The NASUWT union, meeting in Bournemouth, says some teachers have found their ability as a teacher questioned after reporting children.

Delegates described children smoking in class or plotting gang-related crimes in school.

A survey of union members found one in seven had been physically assaulted.

And eight in 10 said they had been verbally abused by a pupil in the past year, according to the self-selecting survey, which was carried out online and by post between February and March this year.

About 12,000 teachers from across the UK responded to the questionnaire, the NASUWT says.

David Morgan, a teacher from Lincolnshire, told the conference teachers had been put on "capability measures" after reporting pupils.

"Some schools have a yellow or red card system and I have known members of staff criticised for over-using the red card," he said.

"So they therefore ignore it and the problem goes down the line to the next lesson."

'Battlegrounds'

Birmingham teacher Maria Hesson described cases where pupils had "threatened teachers with assault and violence", "invaded personal space" and smoked out of the window during lessons.

There had also been "gang-related issues" in the classroom, she said, where pupils had apparently been plotting to take other children's mobile telephones.

She said teachers in one Birmingham school had gone on strike because their managers did not accept there was a problem with discipline.

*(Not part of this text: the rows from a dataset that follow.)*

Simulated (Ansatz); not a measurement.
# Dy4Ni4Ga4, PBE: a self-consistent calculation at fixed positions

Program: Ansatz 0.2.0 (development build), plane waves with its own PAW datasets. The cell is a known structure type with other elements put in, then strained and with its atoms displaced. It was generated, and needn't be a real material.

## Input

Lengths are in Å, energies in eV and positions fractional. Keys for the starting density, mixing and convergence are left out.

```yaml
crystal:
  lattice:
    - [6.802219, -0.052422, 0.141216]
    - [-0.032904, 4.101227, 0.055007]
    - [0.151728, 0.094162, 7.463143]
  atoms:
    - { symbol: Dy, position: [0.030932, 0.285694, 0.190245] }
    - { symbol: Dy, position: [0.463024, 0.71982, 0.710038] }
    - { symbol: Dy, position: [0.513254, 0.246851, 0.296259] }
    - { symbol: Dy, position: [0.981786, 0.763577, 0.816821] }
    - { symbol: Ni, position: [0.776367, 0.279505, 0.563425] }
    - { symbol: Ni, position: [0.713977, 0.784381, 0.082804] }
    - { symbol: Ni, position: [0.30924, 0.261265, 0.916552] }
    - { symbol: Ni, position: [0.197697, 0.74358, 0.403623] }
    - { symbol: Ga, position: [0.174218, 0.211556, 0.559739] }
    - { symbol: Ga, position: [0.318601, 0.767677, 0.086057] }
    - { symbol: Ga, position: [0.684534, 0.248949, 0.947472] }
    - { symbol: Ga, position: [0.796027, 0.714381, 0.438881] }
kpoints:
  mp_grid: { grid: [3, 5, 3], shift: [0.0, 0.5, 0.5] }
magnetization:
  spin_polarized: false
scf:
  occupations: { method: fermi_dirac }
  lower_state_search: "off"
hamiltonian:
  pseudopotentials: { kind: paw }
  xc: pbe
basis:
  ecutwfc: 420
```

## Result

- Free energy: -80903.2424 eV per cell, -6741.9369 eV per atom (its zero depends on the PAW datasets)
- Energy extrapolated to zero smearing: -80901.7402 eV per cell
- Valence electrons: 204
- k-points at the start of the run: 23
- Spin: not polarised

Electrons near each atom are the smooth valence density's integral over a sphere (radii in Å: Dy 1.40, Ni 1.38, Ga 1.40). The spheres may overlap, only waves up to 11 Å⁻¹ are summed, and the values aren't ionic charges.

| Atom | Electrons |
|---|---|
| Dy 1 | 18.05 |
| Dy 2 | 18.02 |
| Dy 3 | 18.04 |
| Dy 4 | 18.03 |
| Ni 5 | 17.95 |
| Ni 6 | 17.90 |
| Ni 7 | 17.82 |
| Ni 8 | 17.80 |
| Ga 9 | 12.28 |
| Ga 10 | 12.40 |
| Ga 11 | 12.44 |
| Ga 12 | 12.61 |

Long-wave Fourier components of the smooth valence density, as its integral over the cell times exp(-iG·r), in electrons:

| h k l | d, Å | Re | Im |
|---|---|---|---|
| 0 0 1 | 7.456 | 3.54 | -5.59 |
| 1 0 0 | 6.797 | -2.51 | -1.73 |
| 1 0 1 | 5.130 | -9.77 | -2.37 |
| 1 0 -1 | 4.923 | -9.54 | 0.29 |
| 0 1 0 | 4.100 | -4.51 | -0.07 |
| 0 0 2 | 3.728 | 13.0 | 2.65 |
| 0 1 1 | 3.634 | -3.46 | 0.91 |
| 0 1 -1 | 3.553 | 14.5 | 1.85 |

"If the government fails to support teachers, classrooms will become battlegrounds and teaching and learning will suffer," she said.

Union executive Paul Desgranges, from Sheffield, told the conference one head had told pupils at a school assembly that if they were behaving badly, it was because their teachers were "not reaching them".

"The same head introduced 'Wow Wednesdays", he said, "where you let your hair down", but one pupil had arrived at a maths lesson and said he was not doing it because of that.

Head teachers' leaders have rejected claims they are not doing enough to support classroom teachers to tackle bad behaviour.

Behaviour 'improving'

Russell Hobby, general secretary of the National Association of Head Teachers, said: "Given that 80% of head teachers still teach in the classroom on a regular basis, NASUWT's comments are wide of the mark.

"Of course it is critical that senior leaders back their staff, and that's exactly what the vast majority do, which is why behaviour in our schools is steadily improving not declining."

A spokesman for the Department for Education said: "Disruptive or violent behaviour has no place whatsoever in the classroom. That is why we have strengthened teachers' powers to put them back in charge.

"Our guidance also makes clear that teachers can use force to remove disruptive pupils from the classroom when necessary."